Patrick Jenkins’ revisionist view (“Private equity groups are more than short-termist asset-strippers”, Inside Business, February 6) no doubt triggered a round of high fives within private equity firms. The problem is not what the column says, but where it stops.
Jenkins is correct that much criticism of private equity is ill-informed, and that this form of investment has moved on from the bestselling business book Barbarians at the Gate.
Private equity (meaning buyouts) started out 40 years ago as a brave new way of doing things and still has a useful role to play. Jenkins refers to a software company called Visma, where private equity firm HG Capital seems to have become a permanent investor beside a revolving crew of other funds. This is a good example of the way the gap between private equity and what it was originally designed to replace has been steadily shrinking.
But Jenkins fails to ask the natural follow-on question. The private equity he describes looks ever more like the quoted company model to which private equity has traditionally claimed to be so superior.

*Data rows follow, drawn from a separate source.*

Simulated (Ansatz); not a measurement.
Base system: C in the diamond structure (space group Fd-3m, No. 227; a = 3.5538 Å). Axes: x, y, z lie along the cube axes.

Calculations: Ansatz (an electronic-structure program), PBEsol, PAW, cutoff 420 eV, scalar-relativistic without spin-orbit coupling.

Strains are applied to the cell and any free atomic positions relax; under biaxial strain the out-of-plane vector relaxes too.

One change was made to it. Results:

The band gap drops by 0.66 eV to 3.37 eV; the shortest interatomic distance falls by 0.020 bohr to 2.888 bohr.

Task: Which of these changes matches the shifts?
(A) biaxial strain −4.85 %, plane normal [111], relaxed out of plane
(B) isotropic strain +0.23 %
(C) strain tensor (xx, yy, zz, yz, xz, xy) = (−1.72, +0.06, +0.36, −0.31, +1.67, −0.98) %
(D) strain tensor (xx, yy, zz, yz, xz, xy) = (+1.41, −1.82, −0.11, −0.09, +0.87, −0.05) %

Why, then, does private equity still receive such favourable special treatment from policymakers and so little well-informed scrutiny from the media?
Taxation of carried interest is always good for a headline, but other issues matter more. Some basic mandatory public disclosure would be a good start. The disclosure needs to be mandatory in order to mitigate the cherry picking that private equity firms can and do get away with today.
The cost to private equity firms of providing this disclosure would be as negligible as the benefit to other parties would be significant. For example, the right mandatory public disclosure would start to make it easier to see whether the gross gains made in private equity are being split appropriately between a few thousand well-paid financiers and the millions of pension scheme members whose cash they invest.
The private equity sector can only be congratulated on the skill with which it continues to play its PR hand.
Meanwhile, both the media and policymakers need to up their game.